To celebrate the latest John Wick film being out, John Wick 3: Parabellum, I decided to take a look at one of my favorite Keanu Reeves films of recent memory (that isn’t John Wick, of course). Back in 2013, I was very excited when Man of Tai Chi was screened at a local theatre and I got a chance to see it. Man of Tai Chi is a martial arts flick that hit all the familiar story beats, it was also a hit with the 6 friends I brought along with me (I had some coupons to use up).
Going back and looking up which year the film came out, I was amused at how much time had passed. It seemed, with the first John Wick movie that came out in 2014, Keanu Reeves hadn’t wasted any time at all, working away. And why would he? Even then, he was doing what he loved-acting, especially in martial arts films. And directing, in this case. Yes, Man of Tai Chi is both directed by and starring Keanu Reeves. It also stars one of his good friends he met on the set of the Matrix-the stuntman Tiger Chen.
Even at a time when I knew relatively little about Tiger Chen, in 2013, I couldn’t help but be amazed by his martial arts prowess. And looking at what Chen has done in the last 20 years since working on the Matrix, like Kill Bill: Vol. 1 or Triple Threat, he hasn’t slowed down, like Reeves. I don’t know if he learned Tai Chi just for this role or if it was something that was always part of his repertoire, but he’s very versatile. Tiger Chen actually grew up quite proficient in a number of martial arts, but notably in Kung Fu.

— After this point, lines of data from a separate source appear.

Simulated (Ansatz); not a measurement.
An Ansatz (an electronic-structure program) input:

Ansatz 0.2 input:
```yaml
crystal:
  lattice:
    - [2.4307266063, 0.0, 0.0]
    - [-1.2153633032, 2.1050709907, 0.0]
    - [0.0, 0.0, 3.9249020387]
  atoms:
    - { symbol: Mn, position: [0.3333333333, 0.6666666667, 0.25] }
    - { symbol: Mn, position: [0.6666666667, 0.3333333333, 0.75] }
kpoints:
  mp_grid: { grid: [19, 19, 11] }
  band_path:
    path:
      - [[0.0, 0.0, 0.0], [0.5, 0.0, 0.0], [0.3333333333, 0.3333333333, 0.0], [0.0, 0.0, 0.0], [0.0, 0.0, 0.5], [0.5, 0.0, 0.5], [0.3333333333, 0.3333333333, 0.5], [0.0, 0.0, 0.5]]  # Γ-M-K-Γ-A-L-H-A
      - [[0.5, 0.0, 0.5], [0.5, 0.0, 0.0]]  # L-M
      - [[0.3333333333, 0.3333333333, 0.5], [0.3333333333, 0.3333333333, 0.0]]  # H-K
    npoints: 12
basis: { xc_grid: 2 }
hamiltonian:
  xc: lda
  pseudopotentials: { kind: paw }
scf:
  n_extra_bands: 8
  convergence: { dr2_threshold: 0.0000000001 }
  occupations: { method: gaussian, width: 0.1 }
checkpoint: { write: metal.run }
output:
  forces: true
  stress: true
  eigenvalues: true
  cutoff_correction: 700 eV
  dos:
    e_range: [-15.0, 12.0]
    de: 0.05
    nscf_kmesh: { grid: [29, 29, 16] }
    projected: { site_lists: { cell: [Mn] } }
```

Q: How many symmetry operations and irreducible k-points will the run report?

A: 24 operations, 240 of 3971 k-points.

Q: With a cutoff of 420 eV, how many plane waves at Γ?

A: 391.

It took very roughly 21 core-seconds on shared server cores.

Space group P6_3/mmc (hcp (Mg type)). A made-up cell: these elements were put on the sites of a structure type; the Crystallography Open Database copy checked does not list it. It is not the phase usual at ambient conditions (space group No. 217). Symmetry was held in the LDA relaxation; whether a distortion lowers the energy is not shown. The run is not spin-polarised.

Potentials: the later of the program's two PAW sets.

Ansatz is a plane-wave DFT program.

Man of Tai Chi doesn’t try to reinvent the wheel with its story but is a serviceable action flick in its execution. HKPD officer Sun-Jing Shi (Karen Mok, Black Mask, Twins Effect) believes she has discovered an underground fighting ring and is obsessed with shutting it down. Fighters for the mysterious billionaire Donaka Mark, creator of the security firm Security System Alliance, are well-paid for winning matches. But, they are quickly dispatched if they are not. The fight comes to a head with the winner reluctant to kill the other participant.
Then, a voice crackles over the PA system, urging the winner to kill the loser and “finish him”. It all feels a bit like Mortal Kombat. Suddenly, a mysterious man in a black mask and a suit comes out and twists the loser’s neck. The winner hardly has time to come to grips with their own failure in their locker room. As they do, the well-dressed Donaka Mark (Keanu Reeves, John Wick 3: Parabellum) strides into the room, chastises the winner, and then guts them. His most recent “winner” was a mole for the HKPD, and Officer Shi’s latest lead has just fallen through again. She has the smallest inkling that, because of Mark’s great financial assets and business ventures, something bigger is going on beneath the surface. Shi gets kicked off the case by her captain, but she’s not so easily dissuaded.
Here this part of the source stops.